The elemental difference between kaizen and innovation is in the way they are implemented and the results they are bringing to the company, even though both bring improvements in the company.
Kaizen is a Japanese word that roughly translates to Continuous Improvement or Continual Improvement. This is in contrast to Innovation which focuses on large improvements in Productivity or Quality through a drastic change either in the product or process. In Kaizen, the focus is on continuous improvement in a series of small incremental steps. Kaizen can be applied at all levels of an organization. At the level of senior management, it would focus on changes in procedures and processes across the organization. At the middle management level, the focus would be on improvement of interdepartmental coordination and in the case of lower-level management and workers, it would focus on the particular department or job. The benefits of Kaizen also increase dramatically as the levels in the organization go up.
Kaizen is characterized by the Kaizen mindset which believes that:
- The existing operations always have a lot of room for improvement
- The existing facilities and methods can always be improved by spending some efforts
- The accumulation of small improvements makes a big difference
- Kaizen is a broad concept under which many other concepts, tools and techniques fit in. Tools such as 5S, Quality circles, the PDCA Cycle, 5Ws and 1H, 3Ms, Poka-Yoke, SMED, Kanban (Just – in –Time), 7QC Tools, etc. came under the umbrella of Kaizen.
Kaizen and Innovation:
Table summarizes the differences between Kaizen and Innovation. The focus of improvement in the Western world focused more on Innovation up to the 1980s. The result of this is the high number of Noble Prizes and Patents obtained by scientists from these countries. On the other hand, Japanese and other Asian countries focused their efforts on Kaizen. This way they were able to compete with the Western countries and also beat them in the performance of their industries. However, both Kaizen and Innovation complement each other. Once a new innovation is made and introduced, it takes some time to stabilize and give benefit to the organization. However, without Kaizen, there would be stagnation and even deterioration in the performance as the product or process grows old. Hence, to sustain the competitive advantage obtained by innovation, it is necessary to perform Kaizen.

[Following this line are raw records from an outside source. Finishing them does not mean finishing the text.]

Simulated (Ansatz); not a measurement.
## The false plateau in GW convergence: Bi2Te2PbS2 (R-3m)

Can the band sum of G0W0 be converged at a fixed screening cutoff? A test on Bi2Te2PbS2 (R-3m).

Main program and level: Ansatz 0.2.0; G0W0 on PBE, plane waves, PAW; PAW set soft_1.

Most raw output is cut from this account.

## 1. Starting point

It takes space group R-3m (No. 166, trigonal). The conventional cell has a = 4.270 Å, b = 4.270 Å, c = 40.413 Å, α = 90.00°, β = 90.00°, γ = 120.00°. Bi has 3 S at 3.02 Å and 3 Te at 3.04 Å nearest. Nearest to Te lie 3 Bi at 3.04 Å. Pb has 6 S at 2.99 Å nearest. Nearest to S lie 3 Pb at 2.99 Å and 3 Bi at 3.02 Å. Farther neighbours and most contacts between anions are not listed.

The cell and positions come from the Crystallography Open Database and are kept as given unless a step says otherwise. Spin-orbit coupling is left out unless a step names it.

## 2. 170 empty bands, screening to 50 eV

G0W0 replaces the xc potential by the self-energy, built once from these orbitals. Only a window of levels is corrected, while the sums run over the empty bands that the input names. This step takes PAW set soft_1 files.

Kaizen, on the other hand, can lead to an excellent performance from old products, processes and machines sometimes even beyond that of new ones. In some cases, the need to go in for new products, processes and machines can be eliminated or delayed if such performance is not required by the market. It was with such an approach that Japanese companies were able to withstand the Oil Shock of the 1970s. In today’s world, most companies adopt a combination of both Kaizen and Innovation depending on the requirements of the market.